The most common misapplication is treating access creep as a one-time recertification gap, which occurs when teams review only directory roles while leaving cloud permissions, secrets, and service-to-service grants untouched.

Examples and Use Cases

Implementing access controls rigorously often introduces review overhead and short-term friction, requiring organisations to weigh faster delivery against the cost of periodic entitlement cleanup.

  • A developer is moved from platform engineering to data analytics, but retains write access to production deployment roles, storage buckets, and a shared secret vault.
  • An AI agent finishes a pilot, yet its service account still has access to ticketing, source control, and external APIs because no offboarding workflow revoked the grants.
  • A contractor receives temporary JIT access during a migration, then the exception remains active after the project closes because the revocation step was never tied to the change ticket.
  • A machine identity used for CI/CD is copied into a new pipeline, but the original permissions are never reduced, creating two active paths to the same privileged resources.

These patterns are discussed in NHI lifecycle guidance in the Ultimate Guide to NHIs, and the operational failure mode is visible in breach patterns catalogued in the 52 NHI Breaches Analysis. For service accounts and API keys, access creep is often the hidden layer beneath what looks like ordinary privilege allocation.

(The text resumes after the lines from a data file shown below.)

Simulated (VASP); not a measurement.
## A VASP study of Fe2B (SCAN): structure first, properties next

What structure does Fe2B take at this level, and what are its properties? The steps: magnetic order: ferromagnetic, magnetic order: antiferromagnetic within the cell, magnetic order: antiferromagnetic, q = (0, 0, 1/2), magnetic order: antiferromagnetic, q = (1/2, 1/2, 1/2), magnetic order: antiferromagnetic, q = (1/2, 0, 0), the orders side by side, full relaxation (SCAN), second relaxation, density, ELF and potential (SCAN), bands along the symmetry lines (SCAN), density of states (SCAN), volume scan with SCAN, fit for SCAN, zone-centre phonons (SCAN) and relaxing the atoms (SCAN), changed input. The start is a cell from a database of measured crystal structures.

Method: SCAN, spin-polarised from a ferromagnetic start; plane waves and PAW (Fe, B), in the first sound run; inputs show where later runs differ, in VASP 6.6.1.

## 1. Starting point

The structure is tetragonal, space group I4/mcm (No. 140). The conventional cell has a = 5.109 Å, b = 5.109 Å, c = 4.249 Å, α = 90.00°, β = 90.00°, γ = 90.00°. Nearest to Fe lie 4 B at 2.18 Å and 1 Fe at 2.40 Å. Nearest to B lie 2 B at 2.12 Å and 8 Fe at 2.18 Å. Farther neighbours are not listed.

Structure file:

Why It Matters in NHI Security

Access creep matters because it breaks least privilege, blurs ownership, and makes incident scope harder to contain. In NHI environments, an old entitlement can become an attacker’s easiest path if an identity is reused, shared, or never rotated. NHI Mgmt Group research shows that the key challenges and risks are often tied to excessive permissions, weak visibility, and incomplete offboarding, while 97% of NHIs carry excessive privileges, increasing unauthorised access and broadening the attack surface.

That finding is especially relevant when organisations rely on long-lived credentials, because the identity problem becomes both a governance issue and an exposure problem. The practical response is to tie access reviews to lifecycle events, use OWASP Non-Human Identity Top 10 guidance for entitlement hygiene, and validate that privileges shrink when the business need ends. Access creep is rarely obvious during normal operations; it becomes visible after an audit failure, a lateral movement investigation, or a compromised account reveals permissions no one expected to still exist.

Standards & Framework Alignment

This section maps relevant standards and security frameworks to the operational risks and controls described in this guidance.

OWASP Non-Human Identity Top 10 address the attack and risk surface, while NIST Zero Trust (SP 800-207) and NIST CSF 2.0 set the governance and control requirements practitioners need to meet.

Framework Control / Reference Relevance
OWASP Non-Human Identity Top 10 NHI-02 Addresses excessive permissions and lifecycle weakness in NHI environments.
NIST Zero Trust (SP 800-207) PDP/PEP principles Zero trust requires continuous verification of identity and authorization scope.
NIST CSF 2.0 PR.AC-4 Least-privilege access management is central to controlling entitlement drift.

Review and reduce NHI entitlements regularly, then revoke stale access at every role or workflow change.